Okay, I won’t start with the cliché that “rules are meant to be broken”, but I’m pretty sure that more than a few photography enthusiasts would agree with me when I say that the well-known Rule of Thirds doesn’t really work all the time.
For the benefit of the uninitiated, the Rule of Thirds is a popular composition guideline for photography and design, where you’re asked to visualize your image as divided into nine equal parts, pretty much like the one shown below:
The Rule says that the prominent elements of your picture must be placed along the lines, or intersections in the grid. Below is an image that more or less follows the said rule:
Works pretty well in the photo above, right? The prominent element is placed on the lower left intersection while the horizon is aligned with the upper-horizontal line of the imaginary grid. However, more experienced photographers may actually consider the Rule of Thirds as more of a guideline than an actual rule. There are some instances when shots would look better (and actually make more sense) when this composition guideline isn’t followed.

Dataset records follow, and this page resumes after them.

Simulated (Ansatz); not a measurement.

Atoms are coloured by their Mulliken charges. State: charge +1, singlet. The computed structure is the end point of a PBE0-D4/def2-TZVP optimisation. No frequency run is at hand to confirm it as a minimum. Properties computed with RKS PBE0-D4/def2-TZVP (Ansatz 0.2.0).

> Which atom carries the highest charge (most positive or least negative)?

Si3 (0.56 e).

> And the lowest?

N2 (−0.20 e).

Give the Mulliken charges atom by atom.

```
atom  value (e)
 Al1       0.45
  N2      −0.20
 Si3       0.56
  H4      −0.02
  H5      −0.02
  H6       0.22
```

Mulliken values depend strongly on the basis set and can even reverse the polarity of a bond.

As seen in the example above, portrait shots show more emphasis and simplicity to the subject when it’s positioned at the dead center of the image. Much more when there are a lot of things going on in the background and you want to set the subject as the center of focus of the viewer.
Prominent Horizontal Lines
Horizontal lines in pictures (like horizons, for example), are easiest to position to follow the Rule of Thirds. Doing so adds more depth and dimension to an image.
However, positioning the horizontal line at the dead center of the image also creates an effect of balance, and gives equal emphasis on both upper and lower halves of the picture. Check out the image below, where positioning the horizon at the center of the image equally shows the beauty of the sky above and the body of water under.
Sometimes you get shots that are beautifully symmetrical on both right and left sides, that it just feels wrong if you’re going to ruin the balance. Take for example the image below:
Seeing that the lines in the image are balanced well on both left and right sides, it wouldn’t feel right to place the subject off-center. When you can see that your subject is in almost perfect symmetry, it may create more impact when the object of interest is placed at the center of the frame.
Night Sky and Star Trail Shots
Let’s say you have this really awesome shot of the Milky Way – you’d definitely want to feature more the sky and less of the landscape in the frame, right?
In star trail and night sky shots like the one above, it only makes sense for you to move the horizon even lower to feature more of the sky. It also creates the impression of vastness of the night sky.
Under the right circumstances (and with enough skill), breaking the Rule of Thirds may actually make your shot more interesting and less predictable. But this doesn’t mean that you go ditch the Rule altogether and breaki it every chance that you get. Experimenting with composition is nice, but it’s a double-edged sword that can either make or break your shot.